WAUSAU – Carissa Whalen said having a space where she can feel powerful and present with others is crucial to having a fulfilling life. 

That’s why Whalen said she decided to open SALT Movement + Meditation, a yoga studio located at 302 N. 7th St. in Wausau, a little more than two years ago. 

The winding journey to opening the studio, she said, started with a move from her hometown in Wisconsin and planting roots on the West Coast. 

“Growing up in Wisconsin, I always felt somewhat dissonant,” she said. “I couldn’t find my own place there and a community that embodied my interests and spiritual depth.”

The disconnect, Whalen said, led her to make a move to California, where she played professional sports.

“I found community and so much growth and love (in California),” she said. “(And there) were women embracing women and supporting women.”

Witnessing the connection and camaraderie amongst peers on the West Coast, Whalen said, made her realize it was something she wanted to bring back to the Wausau area so others could experience it, too. 

“(Wisconsin) is competitive,” she said. “I feel like there’s so much power in people realizing their worth and beauty and discovering themselves… The more comfortable you become with that, the more you’re able to support and bring that out of the people around you.”

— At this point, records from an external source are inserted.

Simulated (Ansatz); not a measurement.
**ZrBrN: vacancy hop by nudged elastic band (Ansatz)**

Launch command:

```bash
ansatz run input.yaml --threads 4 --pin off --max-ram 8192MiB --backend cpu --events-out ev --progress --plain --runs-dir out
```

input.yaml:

A few years ago, Whalen said she was back in the area visiting family when she decided to join a hot yoga session at a studio downtown – something she did often while in California and found community in.

However, when leaving the class, she said “everyone in the lobby was sobbing.”

After talking with the owner, Whalen said she discovered the studio was closing, and that was the last class. 

“What are the chances?” she said. “I finally find this community there, finally find someone who’s doing it and is committed to supporting Central Wisconsin with that space, and then it’s about to close down.”

The timing, she said, felt a bit like fate.

“I went back (to California) and… I was like, ‘I’m going to open a studio (in Wausau),’” she said. “‘I’m going to figure out a way.’”

At SALT, Carissa Whalen said instructors meet and appreciate class participants where they are at. Photo Courtesy of SALT

And, in December 2021, Whalen said she purchased the yoga studio back home, and by February 2022, the doors to SALT were open.

“It was a space founded on the desire to cultivate community and allow women – and all people – to feel beautiful and confident in the skin they’re in,” she said. 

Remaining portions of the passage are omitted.